Unraveling reported dreams with text analytics
This work addresses the need for automated dream analysis and detection, which could benefit psychologists and researchers, but it is incremental as it builds on existing psychological theories like the continuity hypothesis.
The study tackled the problem of distinguishing reported dreams from other personal narratives using text analytics, finding that dream texts could be identified nearly perfectly based on uncertainty markers and scene descriptions, with lower discourse coherence compared to non-dream narratives.

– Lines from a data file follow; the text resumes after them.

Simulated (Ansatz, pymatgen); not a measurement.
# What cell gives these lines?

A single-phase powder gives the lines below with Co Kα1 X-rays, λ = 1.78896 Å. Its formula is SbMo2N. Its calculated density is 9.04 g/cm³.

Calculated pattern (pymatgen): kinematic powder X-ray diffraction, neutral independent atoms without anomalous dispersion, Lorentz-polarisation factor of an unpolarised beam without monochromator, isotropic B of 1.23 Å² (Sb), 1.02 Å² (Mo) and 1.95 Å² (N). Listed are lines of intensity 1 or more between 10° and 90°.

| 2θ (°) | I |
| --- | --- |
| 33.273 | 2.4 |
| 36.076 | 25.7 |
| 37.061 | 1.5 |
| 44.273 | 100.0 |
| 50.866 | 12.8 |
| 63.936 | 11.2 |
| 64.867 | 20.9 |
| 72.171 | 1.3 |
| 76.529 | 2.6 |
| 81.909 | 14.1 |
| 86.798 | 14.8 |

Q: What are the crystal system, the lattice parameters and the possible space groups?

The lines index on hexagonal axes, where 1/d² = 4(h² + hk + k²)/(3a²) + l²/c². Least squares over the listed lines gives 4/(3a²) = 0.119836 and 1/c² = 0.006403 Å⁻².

We investigate what distinguishes reported dreams from other personal narratives. The continuity hypothesis, stemming from psychological dream analysis work, states that most dreams refer to a person's daily life and personal concerns, similar to other personal narratives such as diary entries. Differences between the two texts may reveal the linguistic markers of dream text, which could be the basis for new dream analysis work and for the automatic detection of dream descriptions. We used three text analytics methods: text classification, topic modeling, and text coherence analysis, and applied these methods to a balanced set of texts representing dreams, diary entries, and other personal stories. We observed that dream texts could be distinguished from other personal narratives nearly perfectly, mostly based on the presence of uncertainty markers and descriptions of scenes. Important markers for non-dream narratives are specific time expressions and conversational expressions. Dream texts also exhibit a lower discourse coherence than other personal narratives.